Like many of you, I have been applying castor oil to my hair follicles after Jay-Z released his 13th studio album 4:44.
I must admit, when I first saw 4:44 billboards quietly popping up all over New York City, I had low expectations. I assumed it would be more of the same (which is still better than 95% of your rap favs of today), mixed with some retort to his wife's Lemonade from the male perspective, to which I had little interest.
But my lawd, I never thought Jigga would come like this--finally.
While sonically the album harkens back to classic Jay-Z, lyrically it is a brand new man--one who is more remorseful, accessible and conscious. I must say the album is a much needed reprieve from the drugged-induced mumble hip-hip era we are living in. The timing is impeccable, and the genius that is Jay when he pushes himself to his rightful place of great lyricism.
Listening from the feminine POV definitely brought on a surge of different emotions for me.
Like most woke women in love with hip-hop, I struggle with an acute case of musical Stockholm Syndrome--a need to protect an art form that both praises and disrespects me in the same breathe with it’s misogyny, chauvinism and objectification of my body. Knowing this, I love the medium still, like any conflicted enabler. Watching Tupac's life play out in the movie “All Eyez on Me” made the two-faced, love-hate of the women that have helped build hip-hop ever clear.
But I digress.
Women remain the lesser-known heroes in the story of hip hop, both as fans, artists, professionals and lovers. More times than revealed, women remain the heroes in their real life, supporting the men they love who may fall short in whatever way.

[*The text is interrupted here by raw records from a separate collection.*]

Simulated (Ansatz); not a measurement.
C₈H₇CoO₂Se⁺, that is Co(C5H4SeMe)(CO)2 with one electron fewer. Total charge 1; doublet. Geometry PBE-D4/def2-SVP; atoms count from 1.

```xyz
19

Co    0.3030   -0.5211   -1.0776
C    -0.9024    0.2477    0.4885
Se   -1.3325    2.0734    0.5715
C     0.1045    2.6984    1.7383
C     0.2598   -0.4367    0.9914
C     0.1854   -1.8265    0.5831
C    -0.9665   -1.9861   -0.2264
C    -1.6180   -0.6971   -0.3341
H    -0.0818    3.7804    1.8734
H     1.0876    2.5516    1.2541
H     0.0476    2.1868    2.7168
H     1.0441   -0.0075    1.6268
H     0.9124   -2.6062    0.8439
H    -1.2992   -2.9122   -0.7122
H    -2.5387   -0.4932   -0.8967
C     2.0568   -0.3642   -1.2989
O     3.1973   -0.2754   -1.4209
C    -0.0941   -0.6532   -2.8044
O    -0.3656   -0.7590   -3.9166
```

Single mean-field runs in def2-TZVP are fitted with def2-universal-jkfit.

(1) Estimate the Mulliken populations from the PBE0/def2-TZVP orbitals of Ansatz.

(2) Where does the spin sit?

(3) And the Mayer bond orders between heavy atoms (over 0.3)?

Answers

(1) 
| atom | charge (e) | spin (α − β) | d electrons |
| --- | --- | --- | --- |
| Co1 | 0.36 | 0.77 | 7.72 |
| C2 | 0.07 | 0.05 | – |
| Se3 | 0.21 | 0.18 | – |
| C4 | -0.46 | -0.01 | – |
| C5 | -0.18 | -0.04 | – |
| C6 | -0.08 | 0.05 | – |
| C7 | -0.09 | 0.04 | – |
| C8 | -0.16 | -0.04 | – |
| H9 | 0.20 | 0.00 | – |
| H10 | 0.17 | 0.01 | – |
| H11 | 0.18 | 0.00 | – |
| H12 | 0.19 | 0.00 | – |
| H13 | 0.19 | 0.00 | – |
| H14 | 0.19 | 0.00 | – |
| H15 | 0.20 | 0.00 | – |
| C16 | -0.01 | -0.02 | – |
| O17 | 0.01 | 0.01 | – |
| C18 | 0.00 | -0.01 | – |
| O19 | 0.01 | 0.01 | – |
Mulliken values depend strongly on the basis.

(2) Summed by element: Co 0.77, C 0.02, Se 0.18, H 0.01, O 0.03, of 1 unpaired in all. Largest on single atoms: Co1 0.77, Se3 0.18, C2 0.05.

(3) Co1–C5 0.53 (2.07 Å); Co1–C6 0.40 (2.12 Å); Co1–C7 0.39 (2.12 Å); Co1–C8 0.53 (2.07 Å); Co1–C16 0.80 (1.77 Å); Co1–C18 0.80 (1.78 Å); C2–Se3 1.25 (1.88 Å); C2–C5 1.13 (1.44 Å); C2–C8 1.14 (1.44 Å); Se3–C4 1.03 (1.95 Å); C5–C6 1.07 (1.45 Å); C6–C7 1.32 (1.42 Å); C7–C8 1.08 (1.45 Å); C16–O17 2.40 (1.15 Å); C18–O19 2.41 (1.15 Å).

Perhaps the most-talked about track, 4:44, Jay opens up about his emotional unavailability and cheating (see also: raggedy) ways with the women in his life then states on another track:
I hear what you are saying here, Jigga, but nah. It is 2017. Let's address.
Whether you can relate to the betrayal of infidelity or not, the overtone of delayed Black male maturity as it relates to the vitality of the black community struck me and cannot be overlooked if we expect to move ahead. I am glad someone of Jay's ilk FINALLY addressed this for the culture because we have failed to do so openly as a collective. It is always black women under stiff criticism from all angles and bares the responsibility of all that goes wrong but rarely are our men held to the same level of criticism and accountability. It was almost as if Jay wanted to apologize on behalf of black men everywhere, in every way they have missed the mark--be it emotionally, mentally, financially-- of what their partner, family and community needs of them.
In my opinion, the album will go down as one of the most of important projects of Jay's career and is a clear call to action for brothers to step up and do better. And for the brothers that already do so, there is still a call to hold your peers to a higher, healthier standard of masculinity that we believe you can be. Because we need you--always have and always will.